The city’s investment portfolio will remain sufficiently liquid to enable the city to meet operating requirements that might be reasonably anticipated. Liquidity shall be achieved by matching investment maturities with forecasted cash flow requirements and by investing in securities with active secondary markets.
(d) 
Yield.
Funds held for future capital projects shall be invested in securities that reasonably can be expected to produce enough income to offset inflationary construction cost increases. However, such funds shall never be exposed to market price risks or default risks that would jeopardize the assets available to accomplish their stated objective, or be invested in a manner inconsistent with applicable federal and state regulations.
(e) 
Risk of Loss.
All participants in the investment process shall seek to act responsibly as custodians of the public trust. Investment officials shall avoid any transactions that might impair public confidence in the city’s ability to govern effectively. The governing body recognizes that in a diversified portfolio, occasional measured losses due to market volatility are inevitable, and must be considered within the context of the overall portfolio’s investment return, provided that adequate diversification has been implemented.

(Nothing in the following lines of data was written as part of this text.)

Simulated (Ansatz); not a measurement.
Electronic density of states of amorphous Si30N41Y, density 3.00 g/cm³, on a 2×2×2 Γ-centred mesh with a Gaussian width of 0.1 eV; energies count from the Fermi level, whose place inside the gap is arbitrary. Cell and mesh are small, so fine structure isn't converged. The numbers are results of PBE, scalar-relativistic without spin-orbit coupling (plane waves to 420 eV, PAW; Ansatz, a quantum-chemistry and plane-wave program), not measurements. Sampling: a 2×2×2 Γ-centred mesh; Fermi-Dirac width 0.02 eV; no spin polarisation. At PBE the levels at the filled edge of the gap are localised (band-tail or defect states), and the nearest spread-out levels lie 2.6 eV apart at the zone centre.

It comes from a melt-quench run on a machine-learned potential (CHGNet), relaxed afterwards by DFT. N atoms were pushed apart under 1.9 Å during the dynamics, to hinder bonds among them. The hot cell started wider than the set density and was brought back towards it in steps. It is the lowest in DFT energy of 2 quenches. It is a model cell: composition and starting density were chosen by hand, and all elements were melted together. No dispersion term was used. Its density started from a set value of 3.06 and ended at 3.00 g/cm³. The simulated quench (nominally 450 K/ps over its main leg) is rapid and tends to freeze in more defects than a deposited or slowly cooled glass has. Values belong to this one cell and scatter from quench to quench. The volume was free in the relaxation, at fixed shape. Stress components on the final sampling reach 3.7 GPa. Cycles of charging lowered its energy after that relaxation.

(Ordinance 462, adopted 1/22/96, Section II)
(a) 
Delegation.
Management responsibility for the investment program is hereby delegated to the city manager. The city manager or his designee shall establish written procedures for the operation of the investment program, consistent with this investment policy. Such procedures shall include explicit delegation of authority to persons responsible for investment transactions.
(b) 
Designation.
All persons involved in investment activities will be referred to as “investment officials”. No person shall engage in an investment transaction except as provided under the terms of this policy and the procedures established by the city manager or his designee. The city manager or his designee shall make recommendations to the city council for approval of all investments. All investment officials must receive proper training through continuing education programs to ensure that prudent and educated investment decisions are made.
(c) 
Quarterly Reports.
The city manager or his designee, shall prepare an investment report quarterly that summarizes recent market conditions, economic developments and anticipated investment conditions. The report shall explain the quarter’s total investment return and compare the return with budgetary expectations.
(d) 
Annual Report.
Within sixty (60) days of the end of the fiscal year, the city manager or his designee, shall prepare a comprehensive annual report on the investment program and investment activity.
(e) 
Due Care.
Investments shall be made with exercise of due care, which persons of prudence exercise in the management of their own affairs, not for speculation but for Investment considering the probable safety of their capital as well as the probable income to be derived.
(f) 
Conflicts of Interest.
Employees and investment officials involved in the investment process shall refrain from personal business activity that would conflict with proper execution of the investment program, or which could impair their ability to make impartial investment decisions. Employees and investment officials shall disclose to the city manager, who in turn shall report to the city council any material financial interests in financial institutions that conduct business with the City of Atlanta, Texas, and they shall further disclose any large personal financial or investment positions that could be related to the performance of the city’s portfolio. Employees and investment officials shall subordinate their personal investment transactions to those of the City of Atlanta, Texas, particularly with regard to the timing of purchases and sales.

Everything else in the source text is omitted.